[LINK] In other news....
Brendan Scott
brendansweb at optusnet.com.au
Tue Jun 26 08:48:25 AEST 2007
Stilgherrian wrote:
> On 25/6/07 1:32 PM, "Rick Welykochy" <rick at praxis.com.au> wrote:
>> Philosophically speaking, it is one thing to relieve another
>> person of their chattel at gunpoint. It is quite another to copy virtual
>> property without actually depriving anyone of anything using a keyboard.
>
> While overall I agree that the crimes of theft and copyright infringement
> are in separate categories, the "without actually depriving anyone of
> anything using a keyboard" is a furphy.
>
> If you make a copy of someone's copyrighted material without paying, you're
> depriving them of whatever profit they would have made had you acquired that
> copy according to the license they want you to follow.

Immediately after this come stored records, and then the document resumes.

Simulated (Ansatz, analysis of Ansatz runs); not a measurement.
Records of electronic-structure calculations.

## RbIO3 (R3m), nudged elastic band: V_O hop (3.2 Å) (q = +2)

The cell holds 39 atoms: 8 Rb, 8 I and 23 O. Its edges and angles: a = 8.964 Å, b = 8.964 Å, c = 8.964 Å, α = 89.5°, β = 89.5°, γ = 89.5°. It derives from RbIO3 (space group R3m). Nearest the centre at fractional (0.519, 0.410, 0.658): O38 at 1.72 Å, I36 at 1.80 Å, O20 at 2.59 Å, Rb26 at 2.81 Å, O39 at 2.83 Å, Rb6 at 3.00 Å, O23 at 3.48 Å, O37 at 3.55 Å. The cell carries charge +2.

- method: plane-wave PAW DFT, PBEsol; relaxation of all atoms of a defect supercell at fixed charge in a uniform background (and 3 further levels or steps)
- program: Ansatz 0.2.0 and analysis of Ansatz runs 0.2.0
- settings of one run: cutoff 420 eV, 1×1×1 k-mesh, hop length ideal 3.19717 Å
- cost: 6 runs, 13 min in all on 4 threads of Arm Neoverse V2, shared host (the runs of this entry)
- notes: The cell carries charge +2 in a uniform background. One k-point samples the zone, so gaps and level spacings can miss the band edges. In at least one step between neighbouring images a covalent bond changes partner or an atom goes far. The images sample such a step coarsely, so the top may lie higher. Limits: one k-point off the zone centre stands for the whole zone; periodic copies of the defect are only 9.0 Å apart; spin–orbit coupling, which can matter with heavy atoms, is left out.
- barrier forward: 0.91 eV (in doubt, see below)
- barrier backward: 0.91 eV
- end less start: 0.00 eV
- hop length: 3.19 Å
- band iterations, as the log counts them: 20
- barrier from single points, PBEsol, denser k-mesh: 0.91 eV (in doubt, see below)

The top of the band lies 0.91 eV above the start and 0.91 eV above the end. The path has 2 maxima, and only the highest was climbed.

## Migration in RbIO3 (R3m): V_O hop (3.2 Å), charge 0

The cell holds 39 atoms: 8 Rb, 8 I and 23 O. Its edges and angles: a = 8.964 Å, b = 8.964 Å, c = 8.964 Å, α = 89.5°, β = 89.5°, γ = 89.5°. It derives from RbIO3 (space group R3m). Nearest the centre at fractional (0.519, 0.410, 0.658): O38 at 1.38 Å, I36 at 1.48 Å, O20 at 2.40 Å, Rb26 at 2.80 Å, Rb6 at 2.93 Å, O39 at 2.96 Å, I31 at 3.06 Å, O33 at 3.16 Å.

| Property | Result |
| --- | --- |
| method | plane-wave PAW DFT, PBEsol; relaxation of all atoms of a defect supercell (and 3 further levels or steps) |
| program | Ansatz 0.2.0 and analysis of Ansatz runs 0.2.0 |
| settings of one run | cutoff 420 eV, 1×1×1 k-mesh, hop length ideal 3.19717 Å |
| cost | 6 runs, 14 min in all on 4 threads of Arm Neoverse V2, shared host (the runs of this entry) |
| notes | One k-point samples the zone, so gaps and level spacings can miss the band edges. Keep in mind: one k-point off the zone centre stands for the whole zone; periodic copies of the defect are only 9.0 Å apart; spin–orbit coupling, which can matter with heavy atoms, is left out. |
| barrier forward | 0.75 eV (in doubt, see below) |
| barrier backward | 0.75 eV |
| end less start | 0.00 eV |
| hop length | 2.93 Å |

The difficulty with this argument is that it is not applied generally. When you use a house some builder built years ago, no one expects you to pay a licence fee to the builder for that use. The reason is property. It would be possible in theory to create a system where builders never actually sell anything, just licence it, but this would undermine lots of things that make our economy work (imagine if everything which you currently "buy" was actually licensed, and every time you used it you needed to work out if your use was complying). There are now job categories which fall under the heading of licensing compliance. Some people claim to specialise in understanding Microsoft licensing. What do these jobs contribute to the economy?
The legislature has chosen to create a category of rights which apply post sale of a thing. In doing so they are undermining the concept of property.